West Seattle is the area west of the Duwamish River and was annexed by Seattle in 1907.

Thanks to the city's many hills, lakes, and bays, all Seattle neighborhoods are distinct. However, none is more a world unto itself than giant West Seattle. It is only minutes from city center travelling down Highway 99 and across the West Seattle Bridge.

West Seattle's miles of rolling peninsula feature many of the city's loveliest parks and beaches, its highest hills, a couple of happening retail districts studded with good restaurants, middle-class neighborhoods blessed with gorgeous views, and a mix of residents as diverse as any in town.

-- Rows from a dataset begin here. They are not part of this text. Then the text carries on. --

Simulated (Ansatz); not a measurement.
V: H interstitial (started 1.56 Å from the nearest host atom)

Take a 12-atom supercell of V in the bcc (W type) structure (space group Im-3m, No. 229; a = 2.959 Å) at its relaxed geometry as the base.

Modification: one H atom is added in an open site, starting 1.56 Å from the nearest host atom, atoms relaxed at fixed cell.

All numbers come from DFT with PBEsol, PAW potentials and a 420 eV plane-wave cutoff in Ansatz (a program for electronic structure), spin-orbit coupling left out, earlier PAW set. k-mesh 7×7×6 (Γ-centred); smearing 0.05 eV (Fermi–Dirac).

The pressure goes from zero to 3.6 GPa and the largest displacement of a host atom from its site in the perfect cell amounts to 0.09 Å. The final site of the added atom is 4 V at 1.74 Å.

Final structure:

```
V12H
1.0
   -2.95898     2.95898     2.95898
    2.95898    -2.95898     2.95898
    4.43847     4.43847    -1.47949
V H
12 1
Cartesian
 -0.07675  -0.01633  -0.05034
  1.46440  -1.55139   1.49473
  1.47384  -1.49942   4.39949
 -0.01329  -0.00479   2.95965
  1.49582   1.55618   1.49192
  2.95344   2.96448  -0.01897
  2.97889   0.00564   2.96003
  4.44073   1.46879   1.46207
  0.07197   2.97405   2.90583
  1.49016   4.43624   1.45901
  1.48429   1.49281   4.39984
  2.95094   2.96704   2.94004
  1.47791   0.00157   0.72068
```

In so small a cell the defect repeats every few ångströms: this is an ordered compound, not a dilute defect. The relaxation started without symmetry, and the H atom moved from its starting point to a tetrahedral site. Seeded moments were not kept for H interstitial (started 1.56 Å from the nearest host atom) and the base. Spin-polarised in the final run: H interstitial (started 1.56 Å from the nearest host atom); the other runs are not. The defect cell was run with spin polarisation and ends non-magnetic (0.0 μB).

West Seattle might be more apt to be called Southwest Seattle because it occupies that quadrant of the city. The "south" part was skipped because Seattle has long been divided along class lines north and south. As the nicest part of the South End, early boosters called the place West Seattle to distance it from its embarrassingly obvious southern location.

There are poor neighborhoods here within miles of very rich ones. Generally, the socio-economic spectrum stretches from the southeast, near immigrant-packed and ironically named White Center, northwestward until one arrives among the leafy, pricey homes overlooking Alki Beach, the city's favorite strand.

Among its residents, West Seattle features more than its share of famous and not-so-famous rock stars, mountaineers, artists and others taken with its unpreposessing, outdoorsy style.


  • California Avenue: Most head for the beach, but this street's two distinct retail districts (Admiral Junction and Alaska Junction) provide reasons to visit. Along with the book shops, antique malls, craft stores, and yoga studios, highlights include Easy Street Records, easily Seattle's coolest record store and cafe; ArtsWest Playhouse & Gallery for live theater, music, comedy, and cabaret, plus a quality art gallery, classes, and workshops; the Admiral Theater for funky second-run movies; across the street is Mission with it's notorious margaritas and pleasing decor; Ovio Bistro for chic dinner fare and a great bar; Metropolitan Market, a tastefully upscale environment for grocery shopping, including exemplary produce, cheese, and wine sections alongside a full-service deli ; West 5, excellent home-cooked favorites and full bar in a retro atmosphere; Lee's Asian Restaurant, the best hole-in-the-wall Chinese joint in Seattle; several good pubs and bistros include Circa, Elliott Bay Brewing and Beveridge Place Pub; West Seattle Nursery, a first-class neighborhood garden center for plants you won't find at Home Depot; and ice cream cones and sandwich at Husky Deli, a neighborhood gathering place beyond compare.
  • West Seattle Golf Course: The best public course in Seattle, with long holes, lots of hills and verdant views. Just off the West Seattle Bridge, south on 35th Ave.
  • Camp Long: It's a real summer camp, now a city park, and a great place to take kids for a romp among meadows, trails, ponds, and the world's original man-made climbing rock.
  • The Seattle Chinese Garden: located at the South Seattle Community College campus along 16th Ave. on Pigeon Hill, it's an excellent, if new, sizeable Chinese pond garden, perfect for a stroll.